By Luke Balleny
LONDON (Thomson Reuters Foundation) – Information on the subsidiaries of the 100 largest publicly traded companies on the London Stock Exchange is difficult to uncover and sometimes impossible, with mining, oil and gas, and insurance among the hardest sectors to get data for, according to a report published by Christian Aid on Tuesday.
FTSE100 companies have created 29,891 subsidiaries but information on turnover, assets, shareholder funds and number of employees is freely available for just 26 percent of them, the report by the aid group said.
Information on 21 percent of the FTSE100 subsidiaries (6,396 companies) is entirely hidden, even for a fee, while information on the remaining 53 percent of companies is available for a fee, the report said.
Mining (46 percent), oil and gas (40 percent), insurance (30 percent) and banking (27 percent) are the sectors most likely to have subsidiaries about which no data at all is available, the report said.
“We were shocked by how little information is freely available about most companies’ subsidiaries,” Katharine Teague, co-author of the report, said in a statement.
“What our findings show is that secrecy is not the exception but the norm, even among the largest 100 companies whose shares are traded on the London Stock Exchange.”
“These are household-name firms in which millions of people invest, through their pension funds and savings. But the secrecy is so deep and widespread that it is like a blindfold on everyone who has financial dealings with these companies,” Teague added.
The subsidiaries’ lack of transparency threatens investors, customers and government regulators as company risk cannot be easily identified, Christian Aid said.
Also, government tax departments may struggle to assess the correct taxes for the subsidiary, a particular worry when numerous countries are still struggling with the effects of the global financial crisis, the aid agency added.
Corporate tax avoidance has risen to the top of the international political agenda, partly as a result of public anger at the tax affairs of major multinational companies such as Starbucks, Google and Apple.
The report also analysed the extent to which the subsidiaries were based in ‘secrecy jurisdictions’, also known as tax havens, as defined by the Financial Secrecy Index.

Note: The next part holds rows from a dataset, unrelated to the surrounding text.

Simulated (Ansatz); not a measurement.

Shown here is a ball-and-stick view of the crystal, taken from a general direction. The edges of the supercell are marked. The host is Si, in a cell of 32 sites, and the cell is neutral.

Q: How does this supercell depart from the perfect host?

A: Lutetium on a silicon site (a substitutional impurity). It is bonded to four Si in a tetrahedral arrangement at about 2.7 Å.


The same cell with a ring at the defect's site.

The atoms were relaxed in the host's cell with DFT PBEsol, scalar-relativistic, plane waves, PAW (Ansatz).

Over 90 percent of the subsidiaries were found to be based in ‘secrecy jurisdictions’ of which the UK is defined as ‘moderately secretive’. However, 14 percent of the subsidiaries are in ‘highly secretive’ tax havens such as Switzerland, Luxembourg, Hong Kong, Bermuda and the Cayman Islands, the report said.
Investment and finance (37 percent), banks (28 percent) and mining (19 percent) have the highest percentage of subsidiaries in highly secretive jurisdictions, the report added.